From: Mike (mike-list@pobox.com)
Date: Thu Oct 04 2007 - 22:44:43 CDT
>>> In addition, the meaning of ranges in sets like [a-z] should also be
>>> consistant with the collation used...
>>
>> I disagree with this. I think that having [a-z] magically
>> mean all characters in a particular language is asking for
>> trouble. In French, would you say that [a-z] should match
>> C WITH CEDILLA or A + ACUTE?
> Having that kind of support allows regexes to be written that match, say
> the top half of a list
> by using [a-k] etc. That's something that you can do in English today,
> but not in any other
> language. You need to decide whether extending regexs to other languages
> should allow
> such uses (in which case you think of collation elements and sorting
> order) or not.
>
> Depending on how many accented letters a language uses, writing the
> equivalent expression manually can be both tedious and error-prone.

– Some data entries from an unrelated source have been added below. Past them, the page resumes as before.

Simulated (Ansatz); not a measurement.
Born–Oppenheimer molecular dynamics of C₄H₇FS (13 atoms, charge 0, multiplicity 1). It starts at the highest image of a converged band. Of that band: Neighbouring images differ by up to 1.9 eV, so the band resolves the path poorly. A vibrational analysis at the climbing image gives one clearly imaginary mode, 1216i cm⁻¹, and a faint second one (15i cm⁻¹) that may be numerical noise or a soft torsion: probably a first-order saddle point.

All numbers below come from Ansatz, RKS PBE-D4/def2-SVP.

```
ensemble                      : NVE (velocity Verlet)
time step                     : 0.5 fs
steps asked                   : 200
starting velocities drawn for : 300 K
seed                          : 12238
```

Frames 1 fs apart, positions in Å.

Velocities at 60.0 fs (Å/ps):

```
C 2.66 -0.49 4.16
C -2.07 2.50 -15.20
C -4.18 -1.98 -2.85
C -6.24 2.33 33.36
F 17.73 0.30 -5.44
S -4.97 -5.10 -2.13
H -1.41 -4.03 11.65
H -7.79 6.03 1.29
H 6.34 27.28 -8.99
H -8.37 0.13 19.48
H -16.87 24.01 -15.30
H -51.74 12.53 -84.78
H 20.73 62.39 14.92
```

The reason I think that [a-z] should only match the 26 code points
is that regular expressions are often used to match things like
domain name parts: [a-zA-Z0-9]([a-zA-Z0-9-]*[a-zA-Z0-9])? where
the allowed characters do not change depending on locale.
I agree that having an easy way to say "match any Swedish character",
or some range of the characters, would be useful; maybe this could be
done using something similar to the \p{} syntax for properties? I
don't want to propose anything since I haven't studied it enough yet.
>> It's my opinion that ranges inside [] should be simple binary
>> order. If you want to do anything fancier, there should be
>> new syntax for it.
> That, or an option?
I would be ok with it being an option.
> Now, other than for canonical decompositions (and conjoining Jamo), I've
> not seen an example that informs me of why it is useful for a regex
> package to be able to match 'ch' as if it were a single code point. Can
> somebody please present a simple example that shows an important use
> case that can't be realized if regexes are limited to a single character
> (plus *canonical* equivalents).
I don't know the reason -- I just implemented all the features
required for level 1 and level 2 conformance, and part of level 2
is being able to do this.
> After all, the atomic elements for writing would be the 'c' and 'h', it
> is only for the purpose of some other text operations that 'ch' are
> (sometimes) considered a unit.
I used to be fluent in written Spanish, but despite that, I never
considered ch, ll, or rr to be single characters. I think I did
a Spanish crossword once where ch went into a single square.